If you're interested in gaining a new skill, you may be pleasantly surprised to find there are many options for senior citizens. Many community-based organizations and institutions of higher learning offer free educational opportunities to seniors.
Free Educational Opportunities for Senior Citizens
Free senior educational opportunities are offered in the form of reduced fees, tax credits, scholarships and, in some cases, free classes or training. However, the availability may vary from one area to another. Some grants or scholarships may be offered to individual seniors based on specific income, skill or other criteria. In other instances, the organizations offering services may receive grant money to pay for training programs that they make available to the general senior population at no cost. However, there are a lot of places to look if you want to get some free education.
Area Agency on Aging
Area Agency on Aging organizations (AAA) are located throughout the United States. Formed after the Older Americans Act was passed in 1973, the AAAs are tasked with the mission of making services and options available to seniors, so they can remain active members of the community for as many years as possible. AAAs offer a wide variety of programs including:
- Training and educational opportunities
- Volunteer opportunities
In many communities, the AAA operates senior centers that offer classes for crafts, computer training, and other types of educational programs.
Local programs vary based on community-specific needs. You can locate your local AAA on the National Association of Area Agencies on Aging website.
Local Community Colleges and Universities
Each state operates a postsecondary education system consisting of a network of community colleges and universities. Some offer discounted or free educational opportunities to senior citizens. The state of Alabama, for example, sponsors a scholarship program for senior adults. This program provides free in-state tuition at two-year colleges to individuals 60 and over who qualify for admission.
Requirements and availability of funds vary greatly from one state to another. If you're interested in finding out what opportunities might be available in your area, contact the financial aid or admissions office at the state schools in your area. Even if the school you want to attend doesn't offer specific funding opportunities for seniors, you may be able to qualify for a Pell grant or other need-based financial assistance program.
Osher Lifelong Learning Institutes
The Bernard Osher Foundation is a nonprofit organization founded in 1977 to provide individuals ages 50 or older the opportunities for learning. The Foundation provides postsecondary scholarships to 120 colleges and university campuses across the United States. The Osher Lifelong Learning Institute offers a wide variety of classes including philosophy, history, art, music, political science, etc. These are noncredit classes without exams or grades. Course availability will vary depending on the state and campus location. A complete list of participating institutions can be found online.
AARP SCSEP Training
The AARP offers free job training to people age 55 and over with low incomes through the Senior Community Service Employment Program (SCSEP). Funded by the United States Department of Labor, this free senior citizen education program is designed to help mature individuals acquire job-related skills needed to enter, or to re-enter, the workforce.

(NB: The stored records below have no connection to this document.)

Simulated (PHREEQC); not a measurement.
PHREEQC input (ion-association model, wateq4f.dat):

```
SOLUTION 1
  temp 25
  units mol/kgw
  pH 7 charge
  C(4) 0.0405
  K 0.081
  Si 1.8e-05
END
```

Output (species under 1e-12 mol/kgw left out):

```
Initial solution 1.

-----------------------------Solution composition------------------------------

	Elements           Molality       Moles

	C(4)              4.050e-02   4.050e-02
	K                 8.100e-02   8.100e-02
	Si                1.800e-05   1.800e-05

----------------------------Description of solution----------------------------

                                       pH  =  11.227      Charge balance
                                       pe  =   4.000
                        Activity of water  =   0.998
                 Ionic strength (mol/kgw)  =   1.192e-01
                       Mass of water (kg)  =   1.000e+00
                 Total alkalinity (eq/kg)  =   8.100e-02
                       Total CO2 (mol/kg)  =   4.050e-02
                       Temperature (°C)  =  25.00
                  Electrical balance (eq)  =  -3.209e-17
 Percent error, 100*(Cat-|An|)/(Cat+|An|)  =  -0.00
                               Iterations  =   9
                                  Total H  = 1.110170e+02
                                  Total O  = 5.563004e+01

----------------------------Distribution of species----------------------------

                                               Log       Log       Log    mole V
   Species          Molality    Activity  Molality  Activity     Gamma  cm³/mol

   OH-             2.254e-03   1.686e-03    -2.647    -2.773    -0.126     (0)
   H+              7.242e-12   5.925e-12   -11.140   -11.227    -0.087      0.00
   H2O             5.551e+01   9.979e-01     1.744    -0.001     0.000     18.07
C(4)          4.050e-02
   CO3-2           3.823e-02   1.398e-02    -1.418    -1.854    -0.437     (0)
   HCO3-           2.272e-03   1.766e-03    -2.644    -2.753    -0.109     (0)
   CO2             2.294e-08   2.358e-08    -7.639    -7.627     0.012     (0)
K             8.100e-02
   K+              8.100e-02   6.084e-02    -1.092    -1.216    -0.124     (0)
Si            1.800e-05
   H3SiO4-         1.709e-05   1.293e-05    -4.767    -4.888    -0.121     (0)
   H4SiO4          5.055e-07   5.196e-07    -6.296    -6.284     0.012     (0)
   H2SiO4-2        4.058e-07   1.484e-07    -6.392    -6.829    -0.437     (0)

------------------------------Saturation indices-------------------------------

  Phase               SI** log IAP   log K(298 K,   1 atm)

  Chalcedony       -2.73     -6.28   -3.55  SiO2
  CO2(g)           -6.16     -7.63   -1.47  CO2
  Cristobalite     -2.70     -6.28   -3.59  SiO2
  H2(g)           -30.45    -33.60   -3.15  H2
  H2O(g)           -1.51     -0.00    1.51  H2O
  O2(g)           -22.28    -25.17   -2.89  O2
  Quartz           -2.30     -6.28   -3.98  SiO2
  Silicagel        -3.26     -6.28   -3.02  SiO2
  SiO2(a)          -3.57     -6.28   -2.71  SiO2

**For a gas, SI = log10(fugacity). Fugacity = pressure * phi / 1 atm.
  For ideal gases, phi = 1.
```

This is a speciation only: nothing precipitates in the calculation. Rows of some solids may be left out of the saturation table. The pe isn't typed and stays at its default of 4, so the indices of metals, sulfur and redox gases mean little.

The AARP Foundation SCSEP program operates in 21 states and in Puerto Rico. You can search for programs by state on the AARP Foundation website. If your state isn't on the list, you can contact the Department of Labor (1-877-US2-JOBS) to find out if there is a SCSEP center in your region that is not associated with AARP or you can visit the Department of Labor website to find out more.
Your local library may offer a number of free personal and professional courses. The New York Public Library, for example, offers more than 80 free technology classes at their facilities across the city. The Older Adult Technology Services (OATS) program serves over 20,000 people a year at 24 technology labs across the city. Their premiere facility, the Senior Planet Exploration Center that provides 5 and 10 week digital technology courses along with workshops, talks, social and cultural events. The courses and events are all provided for free. Contact your local library or visit the calendar of events on their website to find out about their class offerings. Oftentimes all you need to participate in their classes is a library card.
The number of online learning opportunities has increased exponentially over the past few years. For seniors, this provides the chance to take classes from home. This is particularly convenient if mobility or transportation may be an issue. Often there is no cost associated or a reduced fee to take a class online. Kaplan in partnership with AARP's Life Reimagined provides a learning portal that includes free personal and professional web-based courses for people 50 years and older. Through their Open Learning portal, you can filter classes by publisher, subject matter or by university. While there is a fee associated with some courses, many courses can be taken for free. Courses are conducted as seminars as well as self-paced programs so students can learn at their own convenience.
Another great way for seniors to learn new skills is to volunteer their time to help nonprofit organizations. Most nonprofits actively seek volunteer assistance on an ongoing basis and offer training opportunities to help volunteer workers get the skills they need to perform the types of services they need. Check with a United Way agency in your area to identify opportunities to acquire new skills and put them to use as a community volunteer.
Getting older should not slow you down from personal or professional growth. Many organizations offer free or reduced-cost educational programs to mature residents so that seniors can continue to grow and improve during the latter part of life.